Friday, March 25, 2016

Faith

Dear Readers,

I was chatting with a good friend online and he so kindly mentioned how much he loved the old Ghostlight blog and how he wished that I would consider bringing it back. I was honored and touched by his outpouring of support, but I was also a little sad. I had given up writing here because I ran out of things to say.

Ghostlight Chicago is no longer based out of Chicago. I now reside in Madison, WI and am still trying to find my way around a new theater community with new personalities and challenges. And that's not to say that Madison caused the lapse in my blog posts - that had happened long before my family made the move. But personal priorities change in your life, and certain things fall by the wayside. However, my friend's compliment really touched me, and it sparked something. A longing to question and explore. To be inspired by what I read and those around me. To find the potential in an action, gesture, or idea and expound upon it. To let it grow rather than letting it pass.

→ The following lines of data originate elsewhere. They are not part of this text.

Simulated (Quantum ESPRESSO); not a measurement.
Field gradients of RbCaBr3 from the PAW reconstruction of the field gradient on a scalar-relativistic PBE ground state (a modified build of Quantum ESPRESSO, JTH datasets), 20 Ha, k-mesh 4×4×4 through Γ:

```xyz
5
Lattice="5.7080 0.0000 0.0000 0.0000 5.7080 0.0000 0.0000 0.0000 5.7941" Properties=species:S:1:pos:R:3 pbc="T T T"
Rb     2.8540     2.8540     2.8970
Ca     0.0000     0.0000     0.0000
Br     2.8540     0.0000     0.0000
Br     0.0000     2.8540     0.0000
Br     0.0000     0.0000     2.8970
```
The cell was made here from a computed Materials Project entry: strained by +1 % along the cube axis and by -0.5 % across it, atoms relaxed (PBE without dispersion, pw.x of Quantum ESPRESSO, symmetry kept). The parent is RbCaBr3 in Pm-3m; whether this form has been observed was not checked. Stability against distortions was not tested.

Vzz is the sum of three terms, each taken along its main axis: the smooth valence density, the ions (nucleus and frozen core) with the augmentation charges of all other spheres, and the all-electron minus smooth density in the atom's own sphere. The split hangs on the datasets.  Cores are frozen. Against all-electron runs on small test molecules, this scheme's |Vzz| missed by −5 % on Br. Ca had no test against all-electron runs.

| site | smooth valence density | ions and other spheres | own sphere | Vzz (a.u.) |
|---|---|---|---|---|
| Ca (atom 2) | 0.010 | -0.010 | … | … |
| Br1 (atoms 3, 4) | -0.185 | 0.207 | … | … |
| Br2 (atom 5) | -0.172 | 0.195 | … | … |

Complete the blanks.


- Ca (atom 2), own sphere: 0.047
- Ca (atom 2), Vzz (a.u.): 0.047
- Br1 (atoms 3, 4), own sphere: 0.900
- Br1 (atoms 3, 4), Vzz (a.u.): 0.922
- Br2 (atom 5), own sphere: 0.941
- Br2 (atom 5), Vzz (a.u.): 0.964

And as I pondered my friends words, I began rehearsals on a new project here in Madison. It's a small company with a storefront space - not unlike all the storefronts I knew and loved in Chicago. Where the work is kindled by passion and a personal desire. As we went through casting, I sometimes wondered why someone would want to be in our play. It wasn't as glamorous as the larger venues. It was a new play with challenging subject matter. There was a lot of risk involved in even going out for the audition.

But that is the beautiful thing about the beginning of any collaboration: the willingness to take the first step. It's a game of "yes and."

You never know how it's going to go. You could be playing with an amazing partner or a selfish curmudgeon. But you have to be open to the whole experience - whatever you are going to get. And as you get some experience under your belt, you become a better judge and what theaters to avoid, but when you're starting out, it can be unnerving.

Sitting in rehearsals in Madison, I feel that I am finally moving beyond the terrifying phase of figuring out how I fit in the theater scene, and more than ever, I am grateful for the artists who have said "yes" to me. Not just on this project - though I am particularly grateful because I think there is a special energy surrounding this cast and this production - but on all my past endeavors. I can't imagine why my friends (even though they knew me and knew what they were getting into) would follow me into some of the adventures I've undertaken. Geppetto at the Cultural Center was one that could have fell flat on it's head. The first act of Pericles done in masks was particularly  crazy. Not to mention the whole ride at Promethean and countless other projects.

I'm saying thank you because what we do it important. And it's not easy. Thank you for sharing of not only your time and talents, but the inner most parts of you - your passions, your fears, and your joys. It is this giving of your whole self that makes the experience and the creation meaningful. The faith that my collaborators and supporters have shown in me over the years has been life changing - I thank you for each and every moment.

And thank you too to Joe. I am saying "yes" to your invitation to reignite the conversation here. And while there may not be daily postings like there were eight (yikes) years ago when I started this blog, I promise to bring thoughtfulness, life, and hope to the words I do write.

Thank you for reading this and continuing to read! More to come soon.